La Mauricie National Park

La Mauricie National Park (LMNP) is a 536 km2 area at the transition of hardwood and eastern white pine (Pinus strobus Douglas ex D. Don) stands of the Mixedwood Plains and the forests of the Eastern Boreal Shield ecozones, approximately 200 km NE of Montreal, Quebec (Figure 1). The park region has a complex fire history and is characterized by a mosaic of conifer, mixedwood, and deciduous forest vegetation. Eastern white pine is found in low numbers scattered throughout the park region with a few remaining stands along waterways. Red oak (Quercus rubra L.) is rare but occurs in association with maple (Acer L.) forests and mainly on hilltops in southern sections of the park. White pine and red oak are both recognized to be fire-adapted and to rely on potentially short fire cycles of <100 years (Cwyner 1977, Loope and Anderton 1998, Dey and Guyette 2000). Boreal forests at higher elevations have moderately long fire cycles of 100 yr to 200 yr (Bergeron et al. 2004b) within a mosaic of very long fire cycles in the eastern hardwood forest (Talon et al. 2005). The relatively short fire cycles near Quebec water bodies. as determined from tree-ring studies has, at times, been an enigma to ecologists. Bergeron (1991) suggested that this could be due to potentially unique lightning ignition patterns near lakes. Alternatively, historians and anthropologists propose that this may be due to human land use patterns along river and lake travel routes (Lewis and Ferguson 1988, Loope and Anderton 1998, Dods 2004).

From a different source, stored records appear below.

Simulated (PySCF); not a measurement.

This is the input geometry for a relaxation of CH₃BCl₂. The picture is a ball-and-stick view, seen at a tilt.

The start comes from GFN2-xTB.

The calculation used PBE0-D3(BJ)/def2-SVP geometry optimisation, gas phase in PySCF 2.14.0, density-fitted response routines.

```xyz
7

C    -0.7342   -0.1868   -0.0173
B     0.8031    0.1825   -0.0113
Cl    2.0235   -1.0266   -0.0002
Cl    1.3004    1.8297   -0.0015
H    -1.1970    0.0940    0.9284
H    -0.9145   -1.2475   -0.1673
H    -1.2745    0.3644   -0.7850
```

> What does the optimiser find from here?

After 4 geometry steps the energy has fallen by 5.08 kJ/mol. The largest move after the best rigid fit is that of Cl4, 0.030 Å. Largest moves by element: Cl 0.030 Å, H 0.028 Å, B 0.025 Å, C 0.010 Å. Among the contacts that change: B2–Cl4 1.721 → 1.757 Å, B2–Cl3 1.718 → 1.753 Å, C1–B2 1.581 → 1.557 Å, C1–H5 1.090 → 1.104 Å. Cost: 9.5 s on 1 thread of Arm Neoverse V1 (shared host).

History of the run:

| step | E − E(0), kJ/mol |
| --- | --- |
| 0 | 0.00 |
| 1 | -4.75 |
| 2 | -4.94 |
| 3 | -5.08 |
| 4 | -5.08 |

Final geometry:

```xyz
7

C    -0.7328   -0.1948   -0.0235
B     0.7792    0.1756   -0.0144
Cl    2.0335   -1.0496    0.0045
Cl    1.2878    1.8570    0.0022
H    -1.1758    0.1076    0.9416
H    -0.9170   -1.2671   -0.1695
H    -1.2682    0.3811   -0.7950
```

The park began prescribed burning in 1991, focusing on restoring the eastern white pine stands that historically bordered lakes and rivers (Quenneville and Thériault 2001, Ortuno et al. 2009) but were removed by extensive logging in the 1800s (Domaine and Hebert 2008). The burning objective was to replicate a historic heterogeneous fire regime with an overall fire cycle of approximately <50 years. Small, low-intensity thinning fires should maintain white pine stands that are resilient to the periodic large, high-intensity burns that occur at a cycle of over 150 years (Cwyner 1977, Guyette et al. 1995). Prescribed fire appears to be successful in removing competing hardwood and conifer species, notably balsam fir (Abies balsamea [L.] Mill.), while leaving seeds from large, fire resistant white pine trees to regenerate on burned substrates following good seed years (Domaine and Hebert 2008).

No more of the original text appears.